JOIN
Get Time
long_comps_topcoder  Problem Statement
Contest: 2011 TCO Marathon Round 3
Problem: StringCompression

Problem Statement

    In this task we will consider a certain method of data compression. The compressed representation of data is a vector of N strings (S[1], S[2], ..., S[N]), where N <= 8. Each character in each string S[i] is a digit or a lowercase letter ('a'-'z'). Only the digits between '2' and N, inclusive, are allowed, so, for example, for N = 5 the set of allowed digits is {'2', '3', '4', '5'}.



In order to decompress such vector of strings into a single string, it's necessary to call decompress(1) and take the return value. The pseudocode for decompress function is shown below:
string decompress(int id) {
	string res = "";
	for (int i = 0; i < length(S[id]); i++) {
		if (S[id][i] is a letter) {
			res += S[id][i]
		} else {
			res += decompress(parseInt(S[id][i]));
		}
	}
}
In other words, the function goes through the characters of S[id], from left to right. Each letter is directly appended to decompression result. Each digit corresponds to a certain string from S (for example, '3' corresponds to S[3]). We call decompress for the corresponding string and append the return value to decompression result.

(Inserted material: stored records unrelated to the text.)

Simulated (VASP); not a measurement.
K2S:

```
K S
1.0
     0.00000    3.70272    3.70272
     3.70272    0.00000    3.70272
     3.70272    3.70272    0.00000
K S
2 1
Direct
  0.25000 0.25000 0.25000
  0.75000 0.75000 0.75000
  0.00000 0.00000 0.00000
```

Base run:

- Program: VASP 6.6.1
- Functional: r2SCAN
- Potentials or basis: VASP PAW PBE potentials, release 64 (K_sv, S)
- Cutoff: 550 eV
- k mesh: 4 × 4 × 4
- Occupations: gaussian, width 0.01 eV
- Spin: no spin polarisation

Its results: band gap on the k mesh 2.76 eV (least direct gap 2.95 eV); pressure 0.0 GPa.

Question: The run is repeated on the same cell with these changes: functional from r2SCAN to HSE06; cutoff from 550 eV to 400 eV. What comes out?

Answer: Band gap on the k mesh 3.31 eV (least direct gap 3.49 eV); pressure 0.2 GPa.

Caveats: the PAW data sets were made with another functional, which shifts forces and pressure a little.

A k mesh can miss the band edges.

In some cases, the decompression routine falls into infinite recursion, making it impossible to decompress the data. Therefore, we impose an additional restriction on the compressed data. Consider a directed graph containing N vertices 1, 2, ..., N. There is an arc from vertex i to vertex j in this graph if and only if S[i] contains an occurrence of digit j. In this task, only such compressed data is allowed that corresponding directed graph doesn't contain a cycle reachable from vertex 1. Note that loop arc is also considered to be a cycle. With this additional restriction, the recursion is always finite and decompression result is well-defined.



Implementation details



You will need to implement the method compress that takes String data and int[] limits as its input parameters. You should compress data into a vector (S[1], S[2], ..., S[N]) as described above. The value of N must be equal to the number of elements in limits. The length of each S[i] should not exceed the value given in i-th (1-based) elements of limits. The return value must be a String[] containing Strings S[1], S[2], ..., S[N], in this exact order.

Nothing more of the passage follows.